Welcome to the June edition of Cloudera Fast Forward’s monthly newsletter. This month, alongside our regular recommended reading, we have two exciting research announcements!
Here in the Fast Forward lab, we’re always asking ourselves a lot of questions. Now we’re asking BERT a lot of questions too! Our current research focus is question answering systems. In place of a report with all our learnings at the end of our research, we’re inviting you to follow along as we explore building a question answering system using modern neural architectures. We just released our third blog in the series, and you can check out each of them below:
Intro to Automated Question Answering
This introductory post discusses what QA is and isn’t, where this technology is being employed, and what techniques are used to accomplish this natural language task.
Building a QA System with BERT on Wikipedia
Follow along with this post to build a working Information Retrieval-based QA system, with BERT as the document reader and Wikipedia’s search engine as the document retriever. This is a fun toy model that that hints at potential real-world use cases.
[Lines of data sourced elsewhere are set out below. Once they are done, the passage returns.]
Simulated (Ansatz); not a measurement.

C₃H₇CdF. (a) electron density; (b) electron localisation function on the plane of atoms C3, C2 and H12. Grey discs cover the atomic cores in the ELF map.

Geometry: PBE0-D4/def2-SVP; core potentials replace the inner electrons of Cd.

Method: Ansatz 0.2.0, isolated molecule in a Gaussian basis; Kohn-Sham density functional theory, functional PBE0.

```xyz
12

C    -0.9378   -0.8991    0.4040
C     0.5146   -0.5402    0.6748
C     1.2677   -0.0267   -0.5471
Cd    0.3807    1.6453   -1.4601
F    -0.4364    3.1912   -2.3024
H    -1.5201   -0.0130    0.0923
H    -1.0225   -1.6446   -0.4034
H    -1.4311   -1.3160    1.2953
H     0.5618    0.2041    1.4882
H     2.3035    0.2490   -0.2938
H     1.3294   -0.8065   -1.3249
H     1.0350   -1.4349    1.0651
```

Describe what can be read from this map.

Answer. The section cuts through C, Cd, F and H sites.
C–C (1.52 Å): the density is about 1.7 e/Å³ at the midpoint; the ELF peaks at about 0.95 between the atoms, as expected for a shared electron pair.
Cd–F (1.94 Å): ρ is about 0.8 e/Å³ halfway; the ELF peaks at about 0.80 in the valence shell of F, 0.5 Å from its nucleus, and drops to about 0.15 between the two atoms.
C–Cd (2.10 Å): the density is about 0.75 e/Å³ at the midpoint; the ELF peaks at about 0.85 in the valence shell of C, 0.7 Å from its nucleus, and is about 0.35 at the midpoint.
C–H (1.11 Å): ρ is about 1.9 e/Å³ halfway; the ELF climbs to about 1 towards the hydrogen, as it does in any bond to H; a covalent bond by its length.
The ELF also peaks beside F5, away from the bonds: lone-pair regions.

Evaluating QA: Metrics, Predictions, and the Null Response
In this post, we look at how to assess the quality of a BERT-like model for Question Answering. We cover what metrics are used to quantify quality, how to evaluate your model using the Hugging Face framework, and the importance of the “null response” – questions that don’t have answers – for both improved performance and more realistic QA output.
Our latest research report — Causality for Machine Learning — is live, and the webinar is available on demand!
Causality is an emerging area of focus in data science practice, especially when we want to make decisions based on our models. Causality provides a framework for understanding which statistical relationships are true, and which only appear to be true in some circumstances. Our report provides guidance on when and how we need to think about causality.
Even when a problem does not require causal reasoning, we can greatly improve the robustness and generalizability of our machine learning models by taking some lessons from causality. The report outlines techniques that enable machine learning models to perform well across diverse unseen environments, including those that they were not trained on. This is applicable to any machine learning problem where we would like our models to perform well across diverse environments. In particular there are applications in natural language processing and computer vision, which we demonstrate in the accompanying prototype, Scene.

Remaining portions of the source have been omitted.